Even if you enjoyed the 'go, go-go girls, go!' humour (and I didn't) of 'Charlie's Angels', the postmodern movie version of the popular 1970s TV series, I'm willing to bet that you barely remember a single detail of its plot. Its sequel, 'Charlie's Angels: Full Throttle', again directed by the oddly named McG, is just as forgettable once you've exited the cinema, inducing a similar sense of emptiness within the viewer, or even mild self-loathing - yet as long as those reels are still rolling, you may be surprised to find yourself grinning like an idiot, fully entertained by the gravity-defying stunts, the logic-defying plot, the taste-defying humour, and even the age-defying Demi Moore as a fallen Angel.
My biggest prejudice against this sequel was the absence of Bill Murray - who can save any bad film, even the first 'Charlie's Angels', from utter damnation - as Bosley. Yet Bernie Mac as the new Bosley is in fact very funny, as is the unexplained absurdity of having two Bosley brothers, one white, one black - and the detail that Bill Murray's Bosley was brought up in South Central.
As is the way with postmodernism, 'Full Throttle' immunises itself against all manner of criticism by anticipating and ironising such criticisms within the film itself. eg. The Angels point out for us that Bosley is a superfluous character whose only purpose is to provide a connection between Charlie's instructions and the Angels' actions. Just how stupid maxed-up sequels can be is made clear when Jason (Matt LeBlanc), the actor-boyfriend of Angel Alex Munday (Lucy Liu), stars in a clearly stupid, maxed-up sequel called 'Maximum Extreme 2', at the Hollywood premiere of which the kick-ass climax of our own sequel, 'Full Throttle', takes place. The set-pieces, to be sure, are all cliched, but the film is only taking the piss out of these cliches, carefully signposting its parodies of 'CSI', 'Cape Fear', 'Grease', 'The Blues Brothers', 'Point Break', 'The Matrix' and the entire James Bond franchise.
Even the film's endless reduction of women to simpering, body-grinding bikini-clad tits n' ass is counterbalanced (somewhat disingenuously) by the fact that these girls are empowered, repeatedly using their looks to distract and outwit the pathetic men on parade in the film (and perhaps in the audience). Indeed, after Jason has revealed to Alex's father (played by John Cleese; another ethnic absurdity) the truth of what she does for a living, all manner of doubles-entendres mislead Mr Munday into believing that she is a sex worker. Of course the real joke is not so much that he is completely wrong, as that he is in fact half right, since the Angels are really both sexual objects and independent women at the same time.

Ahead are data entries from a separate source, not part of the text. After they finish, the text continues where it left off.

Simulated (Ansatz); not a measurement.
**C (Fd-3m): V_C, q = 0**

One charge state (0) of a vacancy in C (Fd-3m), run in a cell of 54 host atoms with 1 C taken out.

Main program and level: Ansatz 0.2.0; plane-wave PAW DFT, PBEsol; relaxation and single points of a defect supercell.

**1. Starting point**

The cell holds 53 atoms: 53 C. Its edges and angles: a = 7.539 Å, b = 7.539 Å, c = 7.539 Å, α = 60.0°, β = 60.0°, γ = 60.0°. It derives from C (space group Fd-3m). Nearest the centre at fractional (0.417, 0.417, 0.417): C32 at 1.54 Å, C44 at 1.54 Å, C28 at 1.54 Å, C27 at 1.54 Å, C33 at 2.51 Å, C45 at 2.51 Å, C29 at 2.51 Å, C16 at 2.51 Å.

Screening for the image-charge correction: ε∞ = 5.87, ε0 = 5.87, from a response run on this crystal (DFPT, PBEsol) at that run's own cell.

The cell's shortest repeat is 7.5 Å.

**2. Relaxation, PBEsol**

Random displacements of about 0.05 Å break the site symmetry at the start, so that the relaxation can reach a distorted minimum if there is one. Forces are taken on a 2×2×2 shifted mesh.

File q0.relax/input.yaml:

In this self-referential hall of mirrors, to criticise is to run the risk of not being in on the film's joke. If you object too loudly to the endless cleavage-wiggling and bum-gags, you risk exposing your own unsophisticated failure to comprehend the deep vein of irony in this shallow film. In other words, when it comes to lowbrow laughs and sexist nonsense, 'Charlie's Angels: Full Throttle' can get away with having its (angel) cake and eating it too.
I went into 'Charlie's Angels: Full Throttle' expecting it to be inane crud. And it is. But it is too mad to be bad, and too clever to be quite as dumb as it keeps insisting it is.